If your talent and HR strategy falls into bad habits an organisation can suffer, and with myths floating around, it can be even harder to distinguish what is right from what is wrong. If issues are not identified early, talent acquisition functions can fall into the trap of plateauing in a crucial year when most should be capitalising on the learning curve of the last 12 months. To avoid the mistakes of previous years, HR and talent teams should introduce best practices and steer clear of these five myths.
1. “Advertising will not attract talent”
In the world of talent acquisition, a lot of things can change in a short amount of time. Whether it is for a new prospect or to replace an employee moving onto pastures new, it’s inevitable that talent professionals will need to recruit team members in the new year.

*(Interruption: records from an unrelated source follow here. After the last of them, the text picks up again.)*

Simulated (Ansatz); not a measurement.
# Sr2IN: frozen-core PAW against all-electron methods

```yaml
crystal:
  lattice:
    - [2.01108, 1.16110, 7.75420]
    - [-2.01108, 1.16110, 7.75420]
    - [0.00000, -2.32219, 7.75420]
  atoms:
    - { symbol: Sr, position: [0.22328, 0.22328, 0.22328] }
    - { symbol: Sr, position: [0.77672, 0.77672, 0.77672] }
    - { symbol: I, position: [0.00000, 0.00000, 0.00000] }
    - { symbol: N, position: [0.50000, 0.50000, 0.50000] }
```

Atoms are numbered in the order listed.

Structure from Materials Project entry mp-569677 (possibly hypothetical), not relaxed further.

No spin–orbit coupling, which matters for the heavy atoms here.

To do this they must ensure they can appeal to new and existing talent through innovative talent acquisition initiatives. One way is to consider advertising for visibility to attract passive and active prospects like Amazon, Cisco, FedEx and competitors are utilising to bring talent to their doors.
If existing employees are not sure of the business’ values and the Employee Value Proposition (EVP) their employer offers, then new employees and candidates certainly won’t be
As seen through Cisco’s ongoing advertising campaign, the multinational tech conglomerate relies on brand endorsements from its employees and it is one of the many proactive examples that SMEs can use today without exhausting many resources. Talent teams can use programmatic advertising and paid social media to reach a highly targeted group of candidates at a relatively low cost.
As a general rule of thumb, if it can work for large corporations, it can typically work for SMEs, and it is a good idea to adapt or leverage advertising options.
2. “Everyone knows what we stand for”
If existing employees are not sure of the business’ values and the Employee Value Proposition (EVP) their employer offers, then new employees and candidates certainly won’t be. In a candidate-driven market, businesses must promote what they stand for in order to stand out and attract like-minded talent.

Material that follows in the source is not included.